Ascii Values and Characters

Internally, characters are stored as integers. For example, each char is stored using 8 bits (0s and 1s). Technically, we could store values that ranged from 0 to 255 this way, or -128 to 127 if we chose to store negative numbers.

However, of these values, only some correspond to printable characters. The standard printable characters have ascii values ranging from 32 to 126. (See the table on page 609 of the text.)

To print the integer equivalent of a character, we can do the following:

printf("%d", 'a');

This will print 97, the ascii code for a lowercase a.

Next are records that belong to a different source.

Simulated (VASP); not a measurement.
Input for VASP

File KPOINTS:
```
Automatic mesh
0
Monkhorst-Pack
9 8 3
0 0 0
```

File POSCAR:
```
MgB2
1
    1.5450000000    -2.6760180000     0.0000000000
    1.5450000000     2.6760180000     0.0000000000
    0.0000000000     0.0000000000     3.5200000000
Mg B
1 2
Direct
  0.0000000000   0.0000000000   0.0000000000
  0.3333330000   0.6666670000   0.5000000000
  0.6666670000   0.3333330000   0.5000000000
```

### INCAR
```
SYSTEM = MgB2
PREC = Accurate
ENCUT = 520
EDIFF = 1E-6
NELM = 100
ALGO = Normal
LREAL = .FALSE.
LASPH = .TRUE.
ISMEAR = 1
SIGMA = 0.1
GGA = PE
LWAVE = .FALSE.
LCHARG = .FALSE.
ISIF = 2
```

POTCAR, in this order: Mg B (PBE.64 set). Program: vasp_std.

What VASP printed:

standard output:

On the otherhand, if we have an integer and want to print the character with its associated ascii code, we can do:

printf("%c", 97);

We can also actually do arithmetic between characters. Consider the following (assuming that val is an integer, and ch is a character storing a lower case letter):

val = ch - 'a';

If ch were 'k', val would be set to 10. In general, this system would determine integer equivalents for all the letters, starting with a=0, b=1, ..., z=25. Somewhat surprisingly, this little "trick" has many uses when dealing with characters.

Escape Sequences

The special characters we have talked about before are ones with escape sequences. When denoted in string literals, we always start these with a backslash. Consider the list on page 176 of the text. You should try some of these out, but the most important are probably:

backslash, double quote, tab, newline, and the null character (this will be come very important once we start talking about strings later).

getchar() and putchar()

These two functions read and write a single character from the keyboard and to the screen, respectively. getchar takes no parameters and returns a char while putchar takes in a single character as a parameter and is void. When processing input character by character, these functions are preferred to using printf and scanf. In particular, the getchar function will not ignore any character, whereas the scanf may do so.

Macros in ctype.h

When processing characters, some pieces of information may be useful such as:

Is a character a letter?

Is a character a digit?

Is a character a lower case letter?

Is a character a white space character?

etc.

The ctype.h library provides some macros that are prewritten that make these computations.

You can essentially think of these macros as functions, but what makes them different is that they are fully "calculated" before run-time. They work very much like a #define, which simply replaces one piece of text with another.

Let's consider the following example that exchanges all lower case characters with their uppercase equivalents and vice versa:

while (c == getchar() != EOF) {

if (isupper(c))

putchar(tolower(c));

else if (islower(c))

putchar(toupper(c));

}

Common Errors and System Considerations

When dealing with character processing, it is better to declare the variable(s) used to read in characters as ints instead of char, due to portability reasons.

Also, in order to test the programs we have viewed today, since we haven't introduced files yet, we must pipe a file as input into our program. This can be done as follows on olympus:

progexec < inputfile

Similarly, if we'd like to pipe the output of our program to a file, we can do that as follows on olympus:

progexec > outputfile

Keep in mind, in order to do this, we must put a filename that does NOT exist on the right hand side of the > sign.

Keeping files for input and output and using the > and < signs can help speed up testing for any program over olympus. (jGRASP apparently does not allow you to pipe in a file as input or output.)